Sourdough Discard Peanut Butter Cookies
If you’re looking for a way to use up your sourdough discard, these peanut butter cookies are the perfect way to do so! Simple to make (you only need one bowl!) and absolutely delicious, this may be your favorite go-to peanut butter cookie recipe!
This recipe is about as straightforward as it comes. No special equipment is needed. No chill time for the dough. The family raved over these cookies. I think you’ll love them too!
Peanut butter cookies have always been a favorite of mine. Especially the peanut butter blossoms with the kiss in the middle. Gah! Perfection!
So, I knew I had to create my own peanut butter cookie recipe with sourdough. It’s not as simple as just throwing discard into a regular cookie recipe and calling it a day.
Adding discard also adds liquid, so the key is to remove excess liquid from the recipe. I did a few tests on this recipe, including only adding the egg yolk (didn’t love it to be honest) and browning the butter (did love it! though this recipe does not call for browning butter).
Ultimately, I found that keeping the recipe to one egg and upping the amount of flour did wonders.
If you try this recipe, please let me know what you thought of it! Reviews or comments are so helpful and are much appreciated!

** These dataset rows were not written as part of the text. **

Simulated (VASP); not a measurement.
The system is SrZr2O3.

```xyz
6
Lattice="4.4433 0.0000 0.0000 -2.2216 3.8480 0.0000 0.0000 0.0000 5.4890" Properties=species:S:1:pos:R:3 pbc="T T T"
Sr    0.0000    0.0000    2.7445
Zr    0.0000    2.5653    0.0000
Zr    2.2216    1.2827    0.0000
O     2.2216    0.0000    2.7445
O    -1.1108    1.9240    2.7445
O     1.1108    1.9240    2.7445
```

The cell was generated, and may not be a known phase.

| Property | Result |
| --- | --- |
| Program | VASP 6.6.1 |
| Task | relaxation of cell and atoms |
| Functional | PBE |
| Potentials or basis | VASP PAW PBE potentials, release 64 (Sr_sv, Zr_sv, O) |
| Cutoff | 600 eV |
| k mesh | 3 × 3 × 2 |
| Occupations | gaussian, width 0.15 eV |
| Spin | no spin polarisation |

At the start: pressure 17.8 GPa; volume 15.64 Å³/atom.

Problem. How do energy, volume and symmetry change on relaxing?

And if you’re looking for more sourdough discard recipes, check out these banana chocolate chip muffins, sourdough discard lemon poppyseed cupcakes, and sourdough discard brownies.
Ingredients
- granulated sugar – I use half granulated sugar and half brown sugar in this recipe.
- brown sugar
- butter – salted butter is all I keep in the kitchen, so salted butter is all I use for baking! If you only have unsalted, simply add 1/2 teaspoon extra salt to the recipe.
- peanut butter – I used a natural creamy peanut butter in this recipe and it turned out lovely each time. You can also use chunky peanut butter if you wish.
- sourdough discard – active or inactive sourdough discard works in this recipe. Active sourdough will just add more of a tangy classic sourdough flavor.
- egg – only one egg is needed for this recipe!
- vanilla extract
- milk – any milk you prefer will work here. I used whole milk.
- all-purpose flour
- baking soda
- salt
Steps to Make The Best Sourdough Discard Peanut Butter Cookies
Step One: Preheat the oven to 350 degrees Fahrenheit. Prepare a baking sheet with parchment paper and set aside. Cream together the granulated sugar, brown sugar, and softened butter with an electric mixer on medium speed.
Step Two: Add the peanut butter, sourdough discard, egg, vanilla extract, and milk, as you continue to mix on medium.
Step Three: Add the flour, baking soda, and salt to the bowl of wet ingredients. Make sure to scrape the sides of the bowl with a rubber spatula to ensure all the ingredients are incorporated.
Step Four: Scoop 2-teaspoon sized balls of dough on the parchment paper. Make a criss-cross mark with a fork now, if you’d like to add it. Bake for about 10 minutes. This recipe makes 18 cookies.
Check Out These Sourdough Discard Recipes
- Sourdough Discard Cinnamon Rolls
- Sourdough Discard Brown Butter Maple Cookies
- Sourdough Discard Banana Chocolate Chip Muffins
- Sourdough Discard Lemon Poppyseed Cupcakes
- Sourdough Discard Peanut Butter Cookies
Helpful Hints
- brown the butter – If you’re looking to take things up a notch, might I suggest browning your butter beforehand? Brown the butter on the stove, allow it to cool for about 10 minutes, then add it to the sugars. Browning the butter removes excess liquid and also adds a sweet, caramel flavor to these cookies.
- let the dough ferment – If you want to add a tangy flavor to these cookies, you can add active sourdough discard to the dough and then chill the dough overnight in the fridge. This will add a more sourdough-like flavor to these peanut butter cookies.
- add mix-ins – chocolate chips, butterscotch chips, or white chocolate chips would be great additions to these cookies. Caramel bits would also be a great choice!
Sourdough Discard Peanut Butter Cookies
Ingredients
- 1/2 cup granulated sugar
- 1/2 cup brown sugar light or dark brown sugar
- 1/2 cup salted butter softened
- 1/2 cup peanut butter
- 1/2 cup sourdough discard active or inactive
- 1 large egg
- 1 teaspoon vanilla extract
- 2 tablespoons milk milk of choice
- 2 cups all-purpose flour
- 1 teaspoon baking soda
- 1/2 teaspoon salt
Instructions
- Preheat oven to 350℉. Line a baking sheet with parchment paper and set aside. Combine the granulated sugar, brown sugar, and softened butter in a large mixing bowl. Cream together with an electric mixer at medium speed.
- Add the peanut butter, sourdough discard, egg, vanilla extract, and milk to the bowl while mixing. Finally, add the flour, baking soda, and salt, mixing until just combined. Use a rubber spatula to scrape the sides of the bowl to ensure you incorporate all the ingredients.
- Scoop out 2-teaspoon sized cookie dough balls and place them 2 inches apart on the baking sheet. Bake for 10 minutes. The cookies should be golden brown around the edges and still soft in the center. This recipe makes about 18 cookies.